In a precedent-setting ruling, the Canadian Radio-television and Telecommunications Commission (CRTC) has issued its first penalty to a foreign-based telemarketer for violations of the Unsolicited Telecommunications Rules.
The administrative monetary penalty (AMP) was paid by a Florida company as part of a settlement for making unsolicited telemarketing calls via an automatic dialing-announcing device (ADAD) to offer cruises to Canadians, many of whom have their phone number registered on the National Do Not Call List (DNCL). In addition, the company did not possess a valid exemption to the National DNCL.
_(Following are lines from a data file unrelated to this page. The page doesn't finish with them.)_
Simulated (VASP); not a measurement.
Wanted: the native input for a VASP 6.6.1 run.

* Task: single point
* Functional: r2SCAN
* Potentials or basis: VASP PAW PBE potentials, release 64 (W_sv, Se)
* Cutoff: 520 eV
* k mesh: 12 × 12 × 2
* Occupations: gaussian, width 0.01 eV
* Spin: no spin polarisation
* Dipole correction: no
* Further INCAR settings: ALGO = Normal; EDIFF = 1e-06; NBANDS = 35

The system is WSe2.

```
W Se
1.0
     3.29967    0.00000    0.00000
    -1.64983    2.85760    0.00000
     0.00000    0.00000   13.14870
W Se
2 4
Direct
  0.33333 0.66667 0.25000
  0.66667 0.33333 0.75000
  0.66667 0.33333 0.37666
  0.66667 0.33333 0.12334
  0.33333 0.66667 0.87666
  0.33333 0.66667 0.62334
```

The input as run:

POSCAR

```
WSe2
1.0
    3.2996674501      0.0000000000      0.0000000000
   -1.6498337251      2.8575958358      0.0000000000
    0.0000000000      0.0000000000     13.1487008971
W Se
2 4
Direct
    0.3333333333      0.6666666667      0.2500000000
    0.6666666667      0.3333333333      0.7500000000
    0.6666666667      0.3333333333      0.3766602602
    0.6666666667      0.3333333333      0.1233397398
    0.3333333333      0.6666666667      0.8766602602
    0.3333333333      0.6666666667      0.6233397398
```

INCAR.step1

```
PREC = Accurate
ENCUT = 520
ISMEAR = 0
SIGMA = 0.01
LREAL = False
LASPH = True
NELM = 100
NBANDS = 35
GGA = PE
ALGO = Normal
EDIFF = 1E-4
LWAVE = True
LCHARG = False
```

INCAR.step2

The robocall campaign in question offered allegedly free cruises to call recipients in exchange for answering a survey. While the telemarketing rules do not apply to true surveys, if the Commission is of the view that the survey is used as a means of generating leads for the purpose of solicitation, known as “selling under the guise”, the calls will be considered to be telemarketing calls and the rules will apply.
The CRTC has, in the past, entered into compliance agreements with foreign telemarketers; however, the announcement marks the first case in which a foreign telemarketer has agreed to pay an administrative monetary penalty under the Telecommunications Act. The Company has also volunteered to cease making unsolicited telemarketing calls to Canadian consumers.
Enforcement actions against foreign operators are time-consuming and necessarily rely on the cooperation of foreign regulatory agencies. The CRTC indicated that during its investigation, it worked closely with the Federal Trade Commission (FTC). It may be that the settlement with Canadian authorities was aided by the fact that a similar investigation for robocalls was underway in the US against the same companies. In this regard, it was announced earlier this month that the FTC and 10 state attorneys general had also taken action against Caribbean Cruise Line Inc. and seven other companies that assisted in a massive telemarketing campaign that resulted in billions of robocalls.
In the CRTC announcement, the Commission’s Chief Compliance and Enforcement Officer noted that this cross-border investigation sends a message to foreign-based telemarketers that they must comply with Canadian telemarketing rules when calling into Canada.
Indeed, the ruling may serve to take the wind out of the sails of non-compliant foreign telemarketers.